Hammond’s imagery extends through her practice. She is an avid printmaker, as evidenced by the etchings included in this show, as well as a sculptor. Her three-dimensional works are often assembled from two-dimensional drawings and prints. Transferred to very thin Japanese gampi paper, layered images of flora and fauna are sewn together to make long, glove-like arms and carefully constructed heads (Hammond’s son Luc was the model); sewing threads trail from seams like veins or tendrils. The delicacy and transparency of the paper is intentionally reminiscent of skin – here again a sort of metamorphosis is taking place. The head’s features, and especially its eyes, are partially obscured by the wings of a large moth; the arms, seemingly discarded, resemble molted snake skins, cast away in preparation for renewal.
Much of Hammond’s inspiration can be traced to her Hudson River property in upstate New York. The several secluded acres surrounding her centuries-old, many-roomed farmhouse have a variety of flowers and plants, a parade of daily animal visitors, and the low but consistent hum of insects. Wings beating, fur shifting, a startled and wild gaze – all comprise the almost imperceptible moments which unfold daily outside Hammond’s studio door. It is in this charged landscape that Hammond navigates both representation and the manifestation of the un-representable, how we experience nature and the many ways we might allow it to change us, and the various skins and outer shells that we shed in order to transition to new, and possibly more whole, selves.

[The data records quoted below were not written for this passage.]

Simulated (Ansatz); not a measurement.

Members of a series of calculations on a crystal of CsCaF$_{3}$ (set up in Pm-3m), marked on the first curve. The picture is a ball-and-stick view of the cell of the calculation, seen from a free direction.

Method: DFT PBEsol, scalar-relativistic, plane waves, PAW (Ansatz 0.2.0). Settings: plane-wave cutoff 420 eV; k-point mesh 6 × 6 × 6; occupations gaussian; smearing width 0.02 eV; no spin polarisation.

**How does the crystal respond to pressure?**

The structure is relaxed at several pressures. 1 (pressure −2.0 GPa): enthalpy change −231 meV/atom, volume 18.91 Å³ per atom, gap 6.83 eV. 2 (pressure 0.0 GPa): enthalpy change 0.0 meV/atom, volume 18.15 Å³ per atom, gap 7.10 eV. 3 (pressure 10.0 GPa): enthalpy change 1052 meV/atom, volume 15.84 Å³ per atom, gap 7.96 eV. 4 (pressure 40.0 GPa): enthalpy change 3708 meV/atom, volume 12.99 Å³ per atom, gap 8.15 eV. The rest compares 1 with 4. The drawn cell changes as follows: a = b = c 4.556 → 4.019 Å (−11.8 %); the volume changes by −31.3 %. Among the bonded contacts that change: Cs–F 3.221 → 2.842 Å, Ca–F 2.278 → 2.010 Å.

Valerie Hammond maintains a fluid artistic practice, distinguishable for her organic approach and deft interaction with different mediums. In all of her work, there is play between the material and the immaterial, the physical and the spiritual: the dichotomy between what is seen and the sensation it provokes. The works inhabit a space she is constantly searching for, straddling the indefinable boundary between presence and absence, material and immaterial, consciousness and the unconscious. Her artwork becomes emblematic not only of the people whose hands she has traced or the subjects she is drawing but of her own evolving artist process-testimony to the passing of time and the quiet dissolution of memory.